Mark McDonald
International Herald Tribune
November 27, 2008
The men came wearing black hoods, firing automatic weapons and throwing grenades, taking hostages, attacking two hotels, a cinema, a café, a train station and other popular and undefended “soft targets.”
- A d v e r t i s e m e n t
An e-mail message to Indian media outlets that claimed responsibility for the bloody attacks in Mumbai on Wednesday night said the militants were from the Deccan Mujahideen.
Global terrorism experts said Thursday they had never heard of the group. And based on its tactics, they said, it was probably not a cell or group linked to Al Qaeda.
“It’s even unclear whether it’s a real group or not,” said Bruce Hoffman, a professor at the School of Foreign Service at Georgetown University and the author of the book “Inside Terrorism.” “It could be a cover name for another group, or a name adopted just for this particular incident.”

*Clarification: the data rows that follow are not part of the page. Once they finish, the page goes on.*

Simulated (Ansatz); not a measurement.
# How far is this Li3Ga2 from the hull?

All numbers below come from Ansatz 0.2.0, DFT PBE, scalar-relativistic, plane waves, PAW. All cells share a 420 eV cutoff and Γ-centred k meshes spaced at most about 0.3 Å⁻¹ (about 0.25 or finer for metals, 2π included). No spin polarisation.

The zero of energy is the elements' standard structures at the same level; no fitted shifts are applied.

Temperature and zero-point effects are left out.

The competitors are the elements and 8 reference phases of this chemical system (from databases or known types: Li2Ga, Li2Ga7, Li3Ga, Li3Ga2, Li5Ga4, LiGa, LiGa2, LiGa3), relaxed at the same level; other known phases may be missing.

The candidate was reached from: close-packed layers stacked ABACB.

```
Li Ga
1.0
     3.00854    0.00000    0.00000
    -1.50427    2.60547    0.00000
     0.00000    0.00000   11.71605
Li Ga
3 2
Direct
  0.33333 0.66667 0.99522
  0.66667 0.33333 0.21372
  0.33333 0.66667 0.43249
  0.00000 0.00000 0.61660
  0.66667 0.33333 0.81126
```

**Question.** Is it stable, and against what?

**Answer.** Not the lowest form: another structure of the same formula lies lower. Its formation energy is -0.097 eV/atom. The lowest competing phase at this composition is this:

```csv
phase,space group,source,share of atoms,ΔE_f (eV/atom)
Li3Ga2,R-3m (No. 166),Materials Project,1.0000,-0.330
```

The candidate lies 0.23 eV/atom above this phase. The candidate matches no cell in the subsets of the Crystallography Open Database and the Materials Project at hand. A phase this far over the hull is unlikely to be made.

Chrtistine Fair, senior political scientist and a South Asia expert at the RAND Corporation, was careful to say that the identity of the terrorists could not yet be known. But she insisted the style of the attacks and the targets in Mumbai suggested that the militants were likely to be Indian Muslims – and not linked to Al Qaeda or the violent South Asian terrorist group Lashkar-e-Taiba.